Bob Lutz isn't afraid to roll the dice, especially when he sees the possibility of hitting the jackpot.

That explains why the former vice chairman of General Motors, who now plays a leadership role with VL Automotive, is teaming up with Chinese auto parts supplier Wanxiang Group in a bid to buy the ailing Fisker.

CNBC has been unable to reach Lutz for a comment on the bid, but sources confirm the VL Automotive-Wainxing bid is one of three offers to buy Fisker.
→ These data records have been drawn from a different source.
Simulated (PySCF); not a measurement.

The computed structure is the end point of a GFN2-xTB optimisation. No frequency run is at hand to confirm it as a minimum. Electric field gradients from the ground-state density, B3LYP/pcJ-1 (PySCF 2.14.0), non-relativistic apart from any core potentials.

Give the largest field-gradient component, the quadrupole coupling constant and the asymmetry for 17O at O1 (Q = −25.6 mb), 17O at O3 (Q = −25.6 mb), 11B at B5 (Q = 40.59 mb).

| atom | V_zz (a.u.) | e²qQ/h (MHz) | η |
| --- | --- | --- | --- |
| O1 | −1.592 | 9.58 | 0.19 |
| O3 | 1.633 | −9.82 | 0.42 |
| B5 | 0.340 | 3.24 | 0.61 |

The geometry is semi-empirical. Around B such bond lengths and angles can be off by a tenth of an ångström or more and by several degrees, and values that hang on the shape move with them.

No other details have been revealed about how much Lutz and his Chinese partners are offering, but it would include buying Fisker through a pre-packaged bankruptcy. Bankruptcy is important because it would allow the company's new owners—whether VL Automotive-Wanxiang or another bidder—to get a stripped-down automaker with a clean balance sheet.

However, it's unclear whether Fisker's $171 million loan with the Department of Energy would be involved in a bankruptcy filing.

(Read More: Fisker Fires Most of Its Rank-and-File Employees)

Lutz On Starting Up an Automaker

Two weeks ago, I talked with Lutz about the state of the auto industry, the slow growth in sales of electric cars and what it takes to start up an automaker. "Getting into the automobile business is not for the faint of heart," he told me.

"We are not spending very much money, so I think we are going to be very profitable. What most of these people do is they spend a ton of money upfront, go hugely into debt, get a big headquarters staff, have 300 or 400 people working for them and it just doesn't compute."

Lutz started VL Automotive with Gilbert Villareal and rolled out a prototype of the Destino at the Detroit Auto Show earlier this year. The Destino is essentially the Fisker Karma with the electric drive train replaced by a V-8 Corvette engine.

Never one to shy from hyping his latest venture, Lutz said last month that there is brisk demand for the Destino, which will sell for more than $175,000.

So Why Would Lutz Want to Buy Fisker, an Electric Car Company?

It would be a win-win for VL Automotive and Wanxiang.

VL Automotive guarantees parts for the Destino, and the Finland plant where the Karma is built has the tooling in place to fire up production again. Wanxiang would get greater access to the U.S. market and Fisker's electric car technology. The Chinese firm recently bought the electric-car battery maker A123 out of bankruptcy.

Bob Lutz
Getty Images
Bob Lutz

Would Lutz Want an Electric Car?

Part of what makes the possibility of Lutz and Wainxing buying Fisker so intriguing is because Lutz has a colorful track record when it comes to assessing environmental issues. Remember, just five years ago Lutz called the idea of global warming a "crock of &%&#".

Those comments overshadow the fact that Lutz understands the potential of the electric car. When has was at GM and it unveiled the Chevy Volt, Lutz was an early advocate to speed up the car's development.

"I have always said, 'Yes the electric revolution is coming, but it's going to be gradual.' And I have always said by 2020 maybe 10% of the vehicle market will be electric," Lutz told me in early May.

(Read More: Founder, Executive Chairman Fisker Automotive Quits)

Addressing the enthusiasm for electric cars from a few years ago Lutz said, "It was like everybody's next car is going to be electric and you knew that that was manifestly impossible, but a lot of people were carried away by the hype. Way too much government money was given away to far too many companies—who by the way did not all spend it wisely."

Karma Models in Demand

Fisker was one of those companies in the electric vehicle market that borrowed money from the government—$171 million, which the company still owes.

Meanwhile, roughly 2,500 Fisker Karmas were built and sold over the last year and half. Many of those are now being sold on the used-car market for half of what they sold for as new, which was often at least $103,000.

(Read More: Cut-Rate Karma: The 'New DeLorean'—At Half Price)

Bill Michlin, a dealer with the Fields Auto Group in Glencoe, Ill., recently sold a Fisker Karma for $59,100. Plenty of people still want the luxury car, he said. "The car is a pleasure to drive. It has horsepower beyond belief for an electric vehicle, and it's so fun and so gorgeous. And now it's available."